London: When you play for a team as beautiful to watch as Ajax, there is always the need for a player who excels at the ugly side of things. Not the fancy flicks and the neat tricks, but the blocks and the bumps, the headers and the thumps. That player is Matthijs de Ligt.
At 19 years old, there should be a boy, but he has matured faster than most. It was a performance which raises the stakes in the pursuit of one of Europe’s most in-demand players, because as good as Ajax are, they had to cling on in London and De Ligt was the reassuring presence they drew strength from.
It had been widely expected De Ligt would follow his young Ajax teammate Frenkie de Jong to Barcelona. That the Ajax boy would want to follow in the footsteps of an Ajax giant, Johan Cruyff, swapping Amsterdam for the capital of Catalonia.

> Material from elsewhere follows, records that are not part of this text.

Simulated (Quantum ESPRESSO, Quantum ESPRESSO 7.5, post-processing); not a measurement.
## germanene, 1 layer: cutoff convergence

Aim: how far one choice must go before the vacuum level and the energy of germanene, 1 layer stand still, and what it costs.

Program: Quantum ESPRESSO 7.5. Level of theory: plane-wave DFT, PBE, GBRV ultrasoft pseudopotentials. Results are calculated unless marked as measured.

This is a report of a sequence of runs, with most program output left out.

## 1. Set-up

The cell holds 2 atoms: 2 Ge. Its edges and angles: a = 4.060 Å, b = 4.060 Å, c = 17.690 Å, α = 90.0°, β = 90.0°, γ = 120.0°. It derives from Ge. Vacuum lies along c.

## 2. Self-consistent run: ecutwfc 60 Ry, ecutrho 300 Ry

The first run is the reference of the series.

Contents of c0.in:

It would be dangerous to assume anything. He has signed no contracts, there is no verbal agreement, he has not promised anyone anything. In his own words, he has “not made up his mind yet”.
The door remains open and every top Premier League club should be trying to wedge it open to make their sales pitch.
De Ligt is probably — although these things are difficult to quantify — the best 19-year-old defensive player in the world, a ball-playing centre-back who, mercifully in the modern era, does not believe he is a defender in name only.
De Ligt is not a frustrated midfielder, even if he can pass like one. He is a centre-back who excels thanks to the array of talent around him and who never forgets his primary objective, all the unpleasant stuff with head, elbows, knees and toes. He is the blue-eyed, blond-haired Ajax boy with the chest of a nightclub bouncer, the square chin of a policeman and the bravery of a solider. There is very little not to like when you have a player sitting at the heart of the side who can split a defence at one end and be the last line of one at the other.
At one point in the first half, as Spurs teetered on the brink of being overrun, De Ligt popped up dribbling into the opposition area. He really should not have been there, but this is Ajax. He was only deprived of a shot by an excellent last-ditch tackle from Danny Rose.
“It’s a fantastic achievement,” said Ajax coach Erik Ten Hag. “We fought like lions. We are halfway there and in good shape. The willpower was very nice to see.
“We can play football in different styles. We can defend very well. We have a team that works together really well. They can fight together really well.”
When Ajax were on top, De Ligt stood watch like a sentry, but when the pressure built, he was the organiser and motivator. When Lucas Moura built up a head of steam, it was Ajax’s young captain who either held him up or forced him wide enough to reduce the threat. On one occasion, there was a gentle brush with his thigh, to send Moura off balance, at the same time as he held both hands up to say he had stopped competing for the ball. Clever defending against a far faster opponent.
At the start of the second half, as the space opened up for Dele Alli to fire a shot into the bottom corner, it was De Ligt who threw himself in the way, the block sending Ajax away on a counter-attack that should have ended with Hakim Ziyech sending David Neres in on goal. Do the basics and do them well — the first line, of the first chapter of the centre-back’s guide.
The fact he is Ajax’s captain while still a teenager tells you something else too. De Ligt is a “franchise player”, a phrase borrowed from American football, but one which means he could be the face of a football club for the next decade. If Manchester United, for example, want to completely rebuild their defence this summer, the foundation stone could well be the young man from Leiderdorp.